Experience With The Church of Jesus Christ of Latter-day Saints
The Pulsipher family was introduced to the Latter Day Saint church while living in Onondaga County, New York, and Zera was baptized on 11 January 1832 by missionary Jared Carter. For the next two years he presided over the branch of the church in that county and served a number of missions to preach his new-found faith. During one of these missions he taught and baptized Wilford Woodruff. The Pulsiphers joined the bulk of the Saints in Kirtland, Ohio in 1835 where Zera was ordained as a First President of the Seventy by Joseph Smith, Jr. on 6 March 1838. After the highest leadership of the Church fled Kirtland in 1838, the remaining First Presidents of the Seventy (including Zera Pulsipher) organized the bulk of the remaining faithful adherents to travel to Far West, Missouri—the new Church headquarters. This group of over 500 Saints was known as the Kirtland Camp and was one of the earliest concerted efforts of mass Mormon migration.
Zera and his family followed the main body of the Church membership as they settled in Far West, Nauvoo, Winter Quarters, and Salt Lake City. He also helped settle Southern Utah in his later years. In each of these areas, Zera provided leadership including helping to locate the settlement of Garden Grove, Iowa; leading a company of 100 to Utah; serving as a city counselor in Salt Lake City for a number of years; and presiding over the settlement of Hebron, Utah 1863-1869.

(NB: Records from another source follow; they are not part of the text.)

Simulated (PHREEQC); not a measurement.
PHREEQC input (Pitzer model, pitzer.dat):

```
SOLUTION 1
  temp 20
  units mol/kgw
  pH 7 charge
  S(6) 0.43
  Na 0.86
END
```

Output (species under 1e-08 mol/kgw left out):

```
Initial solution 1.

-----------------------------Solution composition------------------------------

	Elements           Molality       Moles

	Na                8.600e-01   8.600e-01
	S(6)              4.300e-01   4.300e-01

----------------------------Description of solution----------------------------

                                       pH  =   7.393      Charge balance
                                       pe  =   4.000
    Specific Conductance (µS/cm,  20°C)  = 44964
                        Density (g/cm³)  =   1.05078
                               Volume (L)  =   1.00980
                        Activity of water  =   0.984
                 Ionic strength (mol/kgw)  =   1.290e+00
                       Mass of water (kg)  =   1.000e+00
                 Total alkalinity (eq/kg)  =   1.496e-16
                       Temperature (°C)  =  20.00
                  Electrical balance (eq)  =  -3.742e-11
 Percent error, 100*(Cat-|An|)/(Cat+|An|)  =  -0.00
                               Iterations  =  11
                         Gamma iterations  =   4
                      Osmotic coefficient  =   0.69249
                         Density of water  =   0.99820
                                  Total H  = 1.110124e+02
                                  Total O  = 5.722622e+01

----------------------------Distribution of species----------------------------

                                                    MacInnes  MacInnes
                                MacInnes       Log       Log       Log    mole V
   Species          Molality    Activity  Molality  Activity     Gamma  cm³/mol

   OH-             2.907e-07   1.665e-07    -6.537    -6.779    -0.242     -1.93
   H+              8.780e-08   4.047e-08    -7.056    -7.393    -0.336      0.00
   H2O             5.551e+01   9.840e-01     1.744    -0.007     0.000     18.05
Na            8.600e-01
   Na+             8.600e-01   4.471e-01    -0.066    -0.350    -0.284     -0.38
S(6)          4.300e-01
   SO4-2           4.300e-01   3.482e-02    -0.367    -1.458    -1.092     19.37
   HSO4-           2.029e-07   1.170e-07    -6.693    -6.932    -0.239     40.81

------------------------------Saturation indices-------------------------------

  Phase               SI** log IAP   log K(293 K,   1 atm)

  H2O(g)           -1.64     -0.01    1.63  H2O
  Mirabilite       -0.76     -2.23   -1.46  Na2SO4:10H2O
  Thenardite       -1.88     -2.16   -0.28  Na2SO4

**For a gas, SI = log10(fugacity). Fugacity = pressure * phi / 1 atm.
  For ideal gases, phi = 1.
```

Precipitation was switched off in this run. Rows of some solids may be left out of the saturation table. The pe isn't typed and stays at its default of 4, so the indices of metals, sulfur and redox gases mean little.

Pulsipher abused the sealing authority by performing unauthorized marriages—most likely of a polygamous nature—and as a result was dropped from the presidency of the Seventy and was either excommunicated or disfellowshipped for a very brief period in the spring of 1862. He was brought before the First Presidency on 12 April 1862 and was rebaptized and ordained a high priest afterwards. Later on, he was ordained a patriarch. Zera died in Hebron, Utah in early 1872 as a member in full fellowship in the Church.